In Antonyuk v. Bruen, a district court judge recently suggested in dicta that New York’s list of sensitive places where guns are prohibited is unconstitutional under the standard set forth in Bruen.  I summarized that opinion here, including why its analysis of sensitive places appears inconsistent with Bruen’s directive to reason by analogy to determine new locations that can be deemed sensitive (beyond government buildings, polling places, and schools).

Antonyuk is not the only ongoing case dealing with sensitive places.  Angelo v. District of Columbia, currently pending in the federal district court in Washington, D.C., was filed on June 30 and involves a challenge by several permitholders to Washington D.C.’s designation of the Metro as a sensitive place where guns are banned (the law was passed in 2014, and went into effect the following year).
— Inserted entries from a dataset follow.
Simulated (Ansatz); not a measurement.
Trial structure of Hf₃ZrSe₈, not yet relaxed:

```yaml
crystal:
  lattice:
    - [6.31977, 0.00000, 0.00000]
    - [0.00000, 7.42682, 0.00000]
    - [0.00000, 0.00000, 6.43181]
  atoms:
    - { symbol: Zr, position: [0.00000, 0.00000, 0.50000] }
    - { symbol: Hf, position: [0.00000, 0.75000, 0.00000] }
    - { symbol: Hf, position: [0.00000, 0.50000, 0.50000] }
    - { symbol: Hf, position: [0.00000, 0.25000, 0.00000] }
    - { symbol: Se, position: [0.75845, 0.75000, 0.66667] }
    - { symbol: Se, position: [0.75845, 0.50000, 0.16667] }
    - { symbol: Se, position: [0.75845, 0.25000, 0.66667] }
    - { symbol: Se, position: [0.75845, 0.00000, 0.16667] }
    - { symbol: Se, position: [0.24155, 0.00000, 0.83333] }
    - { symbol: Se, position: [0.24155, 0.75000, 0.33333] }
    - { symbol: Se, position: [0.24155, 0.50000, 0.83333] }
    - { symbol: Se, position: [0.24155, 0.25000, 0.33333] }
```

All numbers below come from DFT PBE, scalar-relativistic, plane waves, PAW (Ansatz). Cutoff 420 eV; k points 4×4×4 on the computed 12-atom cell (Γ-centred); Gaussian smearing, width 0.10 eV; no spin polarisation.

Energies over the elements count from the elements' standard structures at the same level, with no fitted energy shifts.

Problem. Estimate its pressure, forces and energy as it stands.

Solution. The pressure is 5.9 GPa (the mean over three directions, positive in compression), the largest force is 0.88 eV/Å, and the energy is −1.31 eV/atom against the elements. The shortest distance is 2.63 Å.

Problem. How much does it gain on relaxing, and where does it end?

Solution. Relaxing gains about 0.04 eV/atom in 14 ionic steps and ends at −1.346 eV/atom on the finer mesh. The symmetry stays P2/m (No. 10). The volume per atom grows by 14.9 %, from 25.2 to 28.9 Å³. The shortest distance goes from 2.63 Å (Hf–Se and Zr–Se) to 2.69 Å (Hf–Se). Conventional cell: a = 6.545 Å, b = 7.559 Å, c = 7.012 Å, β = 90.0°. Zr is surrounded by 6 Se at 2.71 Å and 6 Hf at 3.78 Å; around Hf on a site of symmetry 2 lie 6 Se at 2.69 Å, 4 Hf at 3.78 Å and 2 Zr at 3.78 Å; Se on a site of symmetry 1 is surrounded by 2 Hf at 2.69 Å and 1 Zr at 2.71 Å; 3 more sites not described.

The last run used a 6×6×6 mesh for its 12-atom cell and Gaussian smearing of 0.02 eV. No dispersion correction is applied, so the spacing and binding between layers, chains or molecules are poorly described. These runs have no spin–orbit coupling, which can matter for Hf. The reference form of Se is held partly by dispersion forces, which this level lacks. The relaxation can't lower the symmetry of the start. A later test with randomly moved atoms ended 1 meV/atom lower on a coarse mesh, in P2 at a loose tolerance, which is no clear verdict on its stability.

The complaint in Angelo argues that the Metro is fundamentally unlike other locations on D.C.’s list of sensitive places—such as government buildings, stadiums, schools, bars, and nightclubs—and that “[t]here is not a tradition or history of prohibitions of carrying firearms on public transportation vehicles.”  The plaintiffs cite colonial laws that imposed a “requirement to carry arms when traveling from home and while attending gatherings.”  The complaint also quotes St. George Tucker’s observation that in “many parts of the United States, a man no more thinks, of going out of his house on any occasion, without his rifle or musket in his hand, than a European fine gentleman without his sword by his side.”  Late-19th-century prohibitions on concealed carry did not, according to the plaintiffs, ban all forms of carry and often made explicit exception for travelers.  Finally, the complaint surveys the current state of public-transportation restrictions and argues that, “other than the District of Columbia, only Illinois, Missouri, New Mexico, and South Carolina [and no former may-issue states] prohibit carry on public transportation.”  The complaint asks for preliminary and permanent injunctive relief striking down D.C.’s prohibition of guns in public transportation vehicles and stations.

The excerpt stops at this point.